A question about example in day9: :thread:
# advent-of-code
j
A question about example in day9: 🧵
why, when going up, next step from
Copy code
......
....H.
....1.
.432..
5.....
is
Copy code
....H.
....1.
..432.
.5....
6.....
and not
Copy code
.....H.
.....1.
....2..
..43...
.5.....
? Why it’s not enough to move just
2
up?
c
Each knot is evaluated in rope order. So 1 is moved, then 2 is left diagonal, and must be moved diagonal. When 2 moves, 3 is left diagonal, and so must also move diagonal.

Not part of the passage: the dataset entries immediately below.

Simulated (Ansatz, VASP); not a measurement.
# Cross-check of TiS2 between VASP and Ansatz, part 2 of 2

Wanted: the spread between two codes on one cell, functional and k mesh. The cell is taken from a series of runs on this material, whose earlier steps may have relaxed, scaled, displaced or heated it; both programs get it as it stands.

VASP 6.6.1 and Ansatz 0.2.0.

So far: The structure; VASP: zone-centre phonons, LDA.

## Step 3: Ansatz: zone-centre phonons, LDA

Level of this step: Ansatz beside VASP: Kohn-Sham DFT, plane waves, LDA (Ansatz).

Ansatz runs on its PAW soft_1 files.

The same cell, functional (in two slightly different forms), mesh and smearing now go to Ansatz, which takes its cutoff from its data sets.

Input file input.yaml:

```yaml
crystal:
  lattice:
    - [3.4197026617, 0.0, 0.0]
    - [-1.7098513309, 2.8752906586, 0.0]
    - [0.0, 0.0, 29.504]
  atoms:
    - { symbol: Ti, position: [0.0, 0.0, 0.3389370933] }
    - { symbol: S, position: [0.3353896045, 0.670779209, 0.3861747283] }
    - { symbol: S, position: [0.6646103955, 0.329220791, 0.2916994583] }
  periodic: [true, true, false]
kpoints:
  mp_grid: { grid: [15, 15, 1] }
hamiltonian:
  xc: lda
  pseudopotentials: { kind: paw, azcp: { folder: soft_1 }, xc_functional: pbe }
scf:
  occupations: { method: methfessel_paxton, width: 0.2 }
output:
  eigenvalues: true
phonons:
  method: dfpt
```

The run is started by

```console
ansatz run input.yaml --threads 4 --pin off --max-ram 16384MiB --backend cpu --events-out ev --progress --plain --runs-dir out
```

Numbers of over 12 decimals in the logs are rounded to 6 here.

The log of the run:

It might help to draw it out on paper, one step at a time.
r
The instructions say "if the head and tail aren't touching and aren't in the same row or column, the tail always moves one step diagonally to keep up". This is why 2 goes diagonally after 1 does its move.
j
@rkechols thanks. so my solution in part 1 worked without taking extra care of this condition, and when doing part 2, I haven’t re-read back all the part 1 Lesson learned 🙂
g
is this correct? I think in this example 2 doesn't have to move at all, as it still "touches" 1
j
if
H
goes up, then
1
follows and “disconnects” from
2
. So
2
needs to follow as well. In my solution, that worked for part 1, the next knot just entered the place previously occupied by the preceding knot. That was wrong for part 2. Then I thought “if it disconnects it should follow the movement of preceding knot”, that was wrong too. Correct solution is “if it disconnects, it should move towards new position of preceding knot”
c
My 2nd part was too low and it worked with the sample resulting in exactly the same output. So I had tried a completely different approach and eventually got it working. The difference was 2 more than the failed attempt. 🤷
c
Part 2 is nasty in that it brings up a situation that didn’t occur in Part 1 namely a knot being moved diagonally away from a knot it was already diagonal to leaving you 2 steps away diagonally.
Whilst the samples didn’t cover it directly the text
the tail always moves one step diagonally to keep up
covers it
e
Eric was kind enough to put in a
However, be careful: more types of motion are possible than before
warning in the text. too bad I didn't see it until after I discovered the issue myself 😅
c
Haha after re-reading it I still hadn’t spotted that
a
I had assumed that a > 1 difference might occur while doing part 1, and after doing part 2 was considering removing that. but now that I see others have had problems, I'm glad I didn't try to refactor it 🙃
r
Just confirming - for part 2, the answer is sum of all tails or just the tail 9?
c
Part 2 is just the tail not the intermediate knots.
r
I think i need to look at my approach again, for part 2 - it gives correct result for testInput and but fails for input. I took a static gird of enough size and performed movement in the grid.
c
I started with that approach and then changed to just record the positions and allowing for positive or negative coordinates. The it was also easy to reduce the movement rules to a simple expression.
r
I wasted time today with that approach and also in debugging why test input passed and actual didn't. Problem was grid size, i dropped the idea and went with just tracking the positions as you said.